Comment by cluckindan
4 days ago
If this was in the US, all financial institutions need to audit their code to comply with NIST SP 800-53.
If they haven’t, it would be ethically dubious for you to not report it.
4 days ago
If this was in the US, all financial institutions need to audit their code to comply with NIST SP 800-53.
If they haven’t, it would be ethically dubious for you to not report it.
In theory there is no difference between theory and practice, but in practice there is.
> If they haven’t, it would be ethically dubious for you to not report it.
I can report all I want, someone needs to act on that report for it to have an effect.
There are people out there who think that some static analysis tool plugged into their CI/CD pipeline is the equivalent of a code audit.
But the aforementioned NIST standard requires a lot more from auditing and operations.

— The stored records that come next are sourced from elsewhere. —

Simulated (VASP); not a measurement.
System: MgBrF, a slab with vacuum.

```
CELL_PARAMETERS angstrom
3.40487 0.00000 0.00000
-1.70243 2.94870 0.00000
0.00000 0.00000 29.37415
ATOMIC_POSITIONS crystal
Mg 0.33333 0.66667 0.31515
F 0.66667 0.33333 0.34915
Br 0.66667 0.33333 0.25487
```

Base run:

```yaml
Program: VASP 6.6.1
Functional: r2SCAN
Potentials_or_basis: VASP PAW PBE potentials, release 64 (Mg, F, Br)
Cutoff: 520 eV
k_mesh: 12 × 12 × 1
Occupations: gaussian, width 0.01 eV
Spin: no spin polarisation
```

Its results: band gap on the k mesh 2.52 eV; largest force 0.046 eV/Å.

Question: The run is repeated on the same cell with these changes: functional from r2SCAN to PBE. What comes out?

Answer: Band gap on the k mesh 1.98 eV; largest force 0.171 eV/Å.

I know what the standard requires. I also know what happens in practice and typically the auditors are understaffed, overworked and their technical expertise is lower than it should be. As a result a lot of stuff slips through the cracks.
What does get flagged though is not getting employee permission for putting photos on the 'team' page. It's good they flag that. I'd rather they also went in much deeper on tech issues.
I've reviewed 270 companies to date. I have yet to find a single one that had audited the source code they imported. It's not untypical to find an installation that automatically updates a whole raft of dependencies during the build phase. And absolutely nobody looks at that code until something breaks.
In my experience, most devs and companies don't consider the dependencies they load 'their' code. They only look at the code they write, not everything they deploy.
These were all multinationals, with very significant US presence.